On September 17, 1976 the Grand Jury of Montgomery County returned a joint indictment against State Representative Thomas Reed and Ronald Williams. They were jointly charged with the statutory offense of bribery, a felony under Code of Alabama, § 13-5-31. Williams was tried in Montgomery County, found guilty "as charged" on May 20, 1977, and sentenced to a term of imprisonment of two years. His conviction was affirmed upon review by the Court of Criminal Appeals.
It is important to observe that the joint indictment of Williams and Reed did not include a charge of conspiracy and it is conceded by the State that Williams was *Page 567 not tried for a conspiracy. Consequently Williams' guilt "as charged" under the indictment would be based either upon his conduct as a principal actor under the bribery statutes or upon his conduct as an aider or abettor. See Code of Alabama, § 13-9-1; Bridges v. State, 48 Ala. App. 249, 263 So.2d 705 (1972). Indeed, it is the State's position that the evidence presented at trial would have supported either conclusion,i.e., that Williams could have been viewed as an accomplice or as a principal. Under either view, according to the State of Alabama, venue properly would have been laid in Montgomery County under § 13-9-1 because, being an accomplice, Williams was culpable as a principal even though he was not physically present in Montgomery when Reed made proposals to Senator Dudley Perry and he, Williams, did nothing in Montgomery County to effect the bribery. (The facts surrounding those proposals are given in the opinion of the Court of Criminal Appeals and need not be repeated here). In other words, as an accomplice Williams would be liable for the acts of Reed which were committed in Montgomery County. This was also the position taken by the majority of the Court of Criminal Appeals in their opinion.
That position, however, fails to take into account the legal effect in our decision in Reed's case. Although Reed was charged with the felony offense of bribery, the jury found Reed guilty of the misdemeanor offense of attempt to bribe under Code of 1975, § 13-9-3. On review of Reed's case by certiorari this Court held that Reed's conviction of the misdemeanor, attempt to bribe, was a legal nullity because any such inchoate offense was subsumed by the bribery offense described in § 13-5-31 and made a felony. We also held that when the jury found Reed guilty of attempted bribery, "the jury necessarily acquitted him of the higher offense — the felony of bribery as charged." Ex parte Reed, Ala., 372 So.2d 876 (1979). In other words, Reed's acquittal of bribery was a finding that there was an absence of sufficient proof that Reed had committed any illegal act of bribery in Montgomery County. It follows, therefore, that there does not exist any act of Reed's in Montgomery County for which Williams could be liable as an accomplice. Therefore it was improper to lay venue in Montgomery County. Constitution of 1901, Art. 1, Sec. 6; Code of 1975, § 15-2-2.
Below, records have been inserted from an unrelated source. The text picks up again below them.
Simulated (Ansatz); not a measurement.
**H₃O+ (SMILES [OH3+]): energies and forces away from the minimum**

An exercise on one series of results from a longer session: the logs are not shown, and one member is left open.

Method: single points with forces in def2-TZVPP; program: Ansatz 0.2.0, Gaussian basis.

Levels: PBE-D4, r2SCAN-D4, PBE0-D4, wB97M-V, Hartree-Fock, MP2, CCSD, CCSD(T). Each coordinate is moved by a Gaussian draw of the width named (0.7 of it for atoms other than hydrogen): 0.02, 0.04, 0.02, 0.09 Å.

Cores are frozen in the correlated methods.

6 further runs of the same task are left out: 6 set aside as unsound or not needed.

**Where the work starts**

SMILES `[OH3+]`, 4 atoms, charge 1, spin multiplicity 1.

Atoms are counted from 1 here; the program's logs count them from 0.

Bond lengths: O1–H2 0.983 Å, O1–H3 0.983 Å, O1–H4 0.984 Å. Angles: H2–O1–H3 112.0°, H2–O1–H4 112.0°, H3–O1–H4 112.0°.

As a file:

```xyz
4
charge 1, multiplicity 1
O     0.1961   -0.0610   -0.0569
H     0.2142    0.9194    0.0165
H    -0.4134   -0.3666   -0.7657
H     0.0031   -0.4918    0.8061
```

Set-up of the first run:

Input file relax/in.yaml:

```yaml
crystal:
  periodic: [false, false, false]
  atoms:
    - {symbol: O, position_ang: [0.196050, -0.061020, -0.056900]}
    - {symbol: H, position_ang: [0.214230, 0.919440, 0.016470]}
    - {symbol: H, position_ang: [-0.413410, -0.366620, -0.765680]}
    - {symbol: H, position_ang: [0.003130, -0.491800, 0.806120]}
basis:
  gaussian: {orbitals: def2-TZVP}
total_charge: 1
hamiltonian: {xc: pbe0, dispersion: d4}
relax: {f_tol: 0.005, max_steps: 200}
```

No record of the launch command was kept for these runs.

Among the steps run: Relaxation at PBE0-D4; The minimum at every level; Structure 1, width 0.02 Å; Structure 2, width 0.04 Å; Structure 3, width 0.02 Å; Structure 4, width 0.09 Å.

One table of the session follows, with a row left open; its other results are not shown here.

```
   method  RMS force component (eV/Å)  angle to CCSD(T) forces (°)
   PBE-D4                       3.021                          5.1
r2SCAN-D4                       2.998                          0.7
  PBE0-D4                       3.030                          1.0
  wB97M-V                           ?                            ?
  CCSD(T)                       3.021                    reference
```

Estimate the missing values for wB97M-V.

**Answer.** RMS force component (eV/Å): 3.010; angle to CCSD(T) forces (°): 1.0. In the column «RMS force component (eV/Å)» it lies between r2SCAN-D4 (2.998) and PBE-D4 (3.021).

Viewing Williams' conduct as that of a principal offender, the record does contain evidence of acts and statements by Williams in Macon County when he and Reed made an offer to Senator Perry. That conduct would have satisfied the venue requirements for a prosecution in Macon County. Accordingly, the decision of the Court of Criminal Appeals finding that venue was proper in Montgomery County was incorrect.
SHORES and EMBRY, JJ., concur.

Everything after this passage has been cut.